Posted on 03/23/2003 4:49:00 AM PST by JohnHuang2
Iraqi Kurds says U.S. hits Islamists for second day
By Joe Logan
SULAIMANIYA, Iraq, March 23 (Reuters) - An Iraqi Kurdish group running part of northern Iraq said U.S. forces had launched a second day of missile strikes there on Sunday against an Islamist group accused by Washington of links to al Qaeda.
An official of the Patriotic Union of Kurdistan (PUK) said U.S. missiles had struck suspected Ansar al-Islam positions near the Iranian border, one day after Washington firing missiles and launching air raids on Ansar's mountainous stronghold.

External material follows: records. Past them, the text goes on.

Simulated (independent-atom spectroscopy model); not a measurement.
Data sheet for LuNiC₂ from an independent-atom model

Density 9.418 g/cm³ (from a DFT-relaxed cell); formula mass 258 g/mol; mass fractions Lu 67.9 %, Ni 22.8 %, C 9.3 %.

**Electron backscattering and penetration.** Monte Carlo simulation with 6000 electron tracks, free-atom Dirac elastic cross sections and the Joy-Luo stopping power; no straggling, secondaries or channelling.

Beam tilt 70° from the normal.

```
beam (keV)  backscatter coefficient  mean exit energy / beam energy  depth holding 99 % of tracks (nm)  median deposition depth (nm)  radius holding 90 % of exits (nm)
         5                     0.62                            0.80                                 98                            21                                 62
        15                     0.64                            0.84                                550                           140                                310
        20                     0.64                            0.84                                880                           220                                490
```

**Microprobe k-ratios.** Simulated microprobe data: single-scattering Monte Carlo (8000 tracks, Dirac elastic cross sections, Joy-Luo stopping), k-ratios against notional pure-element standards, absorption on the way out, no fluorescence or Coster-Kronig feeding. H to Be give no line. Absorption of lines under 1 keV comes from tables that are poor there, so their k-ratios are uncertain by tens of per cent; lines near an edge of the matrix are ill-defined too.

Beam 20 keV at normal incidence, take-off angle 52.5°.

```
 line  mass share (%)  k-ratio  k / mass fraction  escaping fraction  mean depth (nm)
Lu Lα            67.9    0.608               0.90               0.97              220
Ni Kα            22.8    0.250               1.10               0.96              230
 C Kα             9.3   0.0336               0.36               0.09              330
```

"There were more strikes overnight, again with cruise missiles," said the official of the PUK, which also accuses Ansar al-Islam of links to the group that Washington blames for the September 11, 2001, suicide attacks on the United States.
Washington accuses Ansar al-Islam, which has several hundred fighters, most of them Kurds, of working to produce chemical weapons with help from al Qaeda, and of ties to an al Qaeda figure it says played a role in the killing of a U.S. diplomat in Jordan last year.
One of the areas targeted on Saturday was the village of Khurmal, which is held by another Islamist group, Komali i-Islami, which the PUK says may be linked to Ansar al-Islam.
Komali officials said many of the casualties from Saturday's strikes -- estimated by the PUK at 100 dead or injured -- had been from their ranks.
On Sunday PUK security forces cordoned off the Komali headquarters in Sulaimaniya, which they said the group had abandoned for Khurmal and other villages near Ansar territory.
Al Jazeera television aired footage on Saturday of what it said were bodies of members of Ansar al-Islam killed in air raids on villages held by the group.
It showed bloodied corpses lying amid rubble and bodies wrapped in blankets being lifted onto a truck.